Wednesday, November 14, 2012

Muero lento

My kindergarten memory rushed to mind the moment I woke up on the floor.

I've told this story before: I was in kindergarten, it was Mother's Day, we had all made roses out of tissue paper. I remember my rose was red, and in the little paper vase I had decorated.
For some reason, I felt very sentimental... and panicked when I realized I missed my mom.
I cried so hard, I passed out. I later woke up surrounded by my classmates, and teacher holding my head.

I do that when emotionally distressed. I mostly pass out the day after I receive news that pisses me off, but I convince myself to bottle up... to "get over." I act cool when the news hits me... but the next day, I find I pass out all over the place.

Today, I was feeling shitty at the gym, but dismissed it as the fucking stupid cold my idiot brother gave me.
As I was doing the final stretches for the day, as I was laying myself of the floor, in the deadman's pose after crawling out of the child's pose... I felt lightheaded and knocked out.
I woke up as I heard my instructor calling out my name and asking if I was ok. She was about to walk over to me when I woke up.

I thought I was fine for the rest of the day, but then my condition worsened, to the point where I projectile vomited a few minutes ago.

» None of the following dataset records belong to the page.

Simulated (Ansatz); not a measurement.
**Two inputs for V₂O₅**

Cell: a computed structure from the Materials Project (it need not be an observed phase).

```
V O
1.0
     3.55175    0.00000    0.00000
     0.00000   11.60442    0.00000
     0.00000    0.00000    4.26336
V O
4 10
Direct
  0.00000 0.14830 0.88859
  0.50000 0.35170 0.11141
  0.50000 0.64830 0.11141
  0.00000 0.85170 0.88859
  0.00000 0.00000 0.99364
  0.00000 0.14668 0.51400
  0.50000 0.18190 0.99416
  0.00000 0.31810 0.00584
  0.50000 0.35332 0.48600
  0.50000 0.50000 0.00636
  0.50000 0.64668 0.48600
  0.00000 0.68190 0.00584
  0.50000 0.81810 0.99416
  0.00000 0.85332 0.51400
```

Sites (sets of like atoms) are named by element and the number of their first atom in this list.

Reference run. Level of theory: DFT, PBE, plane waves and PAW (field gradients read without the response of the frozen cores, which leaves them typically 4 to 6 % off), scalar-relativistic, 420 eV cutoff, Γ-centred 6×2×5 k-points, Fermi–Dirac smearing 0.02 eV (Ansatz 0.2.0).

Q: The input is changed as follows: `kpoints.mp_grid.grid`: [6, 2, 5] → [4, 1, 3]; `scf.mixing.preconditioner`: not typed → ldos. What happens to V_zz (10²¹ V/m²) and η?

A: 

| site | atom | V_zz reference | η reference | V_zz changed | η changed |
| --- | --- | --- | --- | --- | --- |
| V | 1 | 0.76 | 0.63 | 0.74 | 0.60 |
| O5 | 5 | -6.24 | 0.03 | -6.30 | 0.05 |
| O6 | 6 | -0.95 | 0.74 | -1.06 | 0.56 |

Last night... was a terrible night.
I tried laughing it off... but given my physical state today, it's obvious something is bothering me more than I'd like to admit.

I haven't cried. I CAN'T. I'm just... so confused.
People think I'm dramatic, but I swear, the shit that happens to me is... I just can't believe it happens. It's insane... so motherfucking IMPROBABLE... yet it happens.

I'll elaborate... I'll write a story about this, but for now, I have to sleep. I feel like my exterior is going to match my interior: dead.